When summer starts fading away, students begin gearing up for another school year. Jen, a college student and a T10/11 paraplegic, has some great tips for making wheeling around campus a little easier.

What is the best backpack for someone in a manual wheelchair?

It took trial and error for Jen. First, Jen recommends using a messenger bag with a long shoulder strap that you can place over one shoulder then lay on your lap. She prefers this style to a traditional backpack because she “doesn’t like things when they’re hanging behind the chair just because you never know if something is going to fall or if someone is going to try to take something.”

As for the material the backpack is made of, Jen prefers polyester because of its durability. She says cotton bags absorb water, (so if it’s raining, you could be left with a wet legs!), and leather bags tend to slide off your lap.
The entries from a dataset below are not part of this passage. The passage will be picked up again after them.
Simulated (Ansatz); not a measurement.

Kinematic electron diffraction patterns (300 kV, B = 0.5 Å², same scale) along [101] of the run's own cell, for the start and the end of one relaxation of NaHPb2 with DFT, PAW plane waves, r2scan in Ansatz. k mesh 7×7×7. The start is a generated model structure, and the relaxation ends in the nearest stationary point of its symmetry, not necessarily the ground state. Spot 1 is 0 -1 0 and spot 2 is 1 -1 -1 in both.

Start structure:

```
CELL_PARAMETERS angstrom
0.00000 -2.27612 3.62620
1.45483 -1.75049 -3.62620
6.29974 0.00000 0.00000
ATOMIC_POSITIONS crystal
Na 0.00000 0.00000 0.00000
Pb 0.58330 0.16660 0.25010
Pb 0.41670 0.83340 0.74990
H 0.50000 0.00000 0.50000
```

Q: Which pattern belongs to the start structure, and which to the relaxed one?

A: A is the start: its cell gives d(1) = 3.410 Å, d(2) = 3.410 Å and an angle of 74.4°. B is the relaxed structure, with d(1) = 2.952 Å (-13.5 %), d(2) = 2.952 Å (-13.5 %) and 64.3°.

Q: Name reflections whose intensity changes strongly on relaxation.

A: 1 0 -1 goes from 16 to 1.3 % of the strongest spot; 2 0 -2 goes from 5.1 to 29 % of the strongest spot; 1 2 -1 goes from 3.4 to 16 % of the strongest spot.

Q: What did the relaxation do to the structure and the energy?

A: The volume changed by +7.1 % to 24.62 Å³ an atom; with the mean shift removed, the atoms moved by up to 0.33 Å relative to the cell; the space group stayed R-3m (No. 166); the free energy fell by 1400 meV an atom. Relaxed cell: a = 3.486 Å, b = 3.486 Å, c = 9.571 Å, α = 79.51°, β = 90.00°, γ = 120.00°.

How do you manage your wheelchair on rainy days?

If you’ve ever tried to hold an umbrella and wheel a manual chair, you know it’s not an easy thing to do! Jen’s solution is an umbrella holder. She found and ordered one online that she puts over one shoulder so that it sits across her chest, and has a hole where the handle of the umbrella can be placed. Now she can free up her hands to push her chair. Jen suggests doing an online search to find an umbrella holder that’s right for you.

Jen also recommends leather gloves to have on hand – quite literally – to help grip wet, slippery wheels. “Leather gloves are the best ones,” she shares. “They’re water resistant, and they just make all the difference.”

How can I stay safe wheeling on campus at night?

“When you’re out on campus late at night, and you have to come back to your apartment, and you’re crossing the street, cars cannot see you when you’re in a wheelchair,” shares Jen. She explained this problem to her dad, and he came up with the idea of incorporating bike lights on her chair. Jen says she pops them onto the side of her chair, and they are a great way to alert motorists of her presence.